The information-age rebels, led by the ski-masked Subcommandante Marcos (whose real name is Rafael Sebastian Guillen) are being assisted by human rights activists and supporters in the southern Mexican state of Chiapas who use the Internet to spread the Zapatista message around the world.

Computer links and satellite television have enabled the Chiapas rebels to marshall international opinion and to spotlight human rights abuses by the Mexican army.

Marcos, the Mexican rebel leader, carries a laptop computer in a backpack and plugs the machine into the cigarette lighter socket of a pick-up truck before tapping out his now famous communiqus. Copied on to floppy disks the statements are taken by courier to supporters who transmit them by telephone to computer bulletin boards.

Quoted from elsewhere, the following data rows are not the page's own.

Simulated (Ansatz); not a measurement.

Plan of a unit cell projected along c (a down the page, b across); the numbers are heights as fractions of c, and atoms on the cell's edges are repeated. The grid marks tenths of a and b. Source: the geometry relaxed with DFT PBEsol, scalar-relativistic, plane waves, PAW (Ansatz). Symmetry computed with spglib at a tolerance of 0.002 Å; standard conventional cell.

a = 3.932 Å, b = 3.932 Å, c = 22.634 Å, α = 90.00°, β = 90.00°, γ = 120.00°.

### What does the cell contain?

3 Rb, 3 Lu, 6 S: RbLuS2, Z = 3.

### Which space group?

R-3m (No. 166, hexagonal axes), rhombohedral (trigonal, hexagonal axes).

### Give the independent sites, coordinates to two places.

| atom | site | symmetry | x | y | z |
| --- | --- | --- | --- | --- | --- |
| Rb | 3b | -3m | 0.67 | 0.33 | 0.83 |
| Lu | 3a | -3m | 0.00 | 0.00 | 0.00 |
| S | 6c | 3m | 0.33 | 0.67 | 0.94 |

"What governments should really fear," the rebel spokesman said recently, "is a communications expert."

As a leader of an army of poorly equipped campesinos hiding in jungle redoubts, Marcos has recognised that information transmitted through cyberspace is more powerful than the rebels' Second World War-era guns.

When the Mexican police raided Zapatista safehouses in the southern state of Veracruz recently, it was reported that they captured more computer disks than bullets. And when Mexico's President Ernesto Zedillo launched a military offensive aimed at capturing Marcos, an "urgent action" alert went out to sympathisers worldwide. It included the direct fax number to the president and the interior minister. As a result of the campaign the president's fax machine either burnt out or was switched off according to Mariclaire Acosta, head of a Mexican human rights group.

During their retreat the Zapatistas handed an international public relations beating to the government by sending a communiqu on to the net claiming that the army was "killing children, beating and raping women...and bombing us".

Harry Cleaver, of the University of Texas at Austin, is a key link in the rebels' information chain. Last year he used hundreds of people linked via the Internet to organise the translation of the book Zapatistas! Documents of the New Mexican Revolution in only three weeks.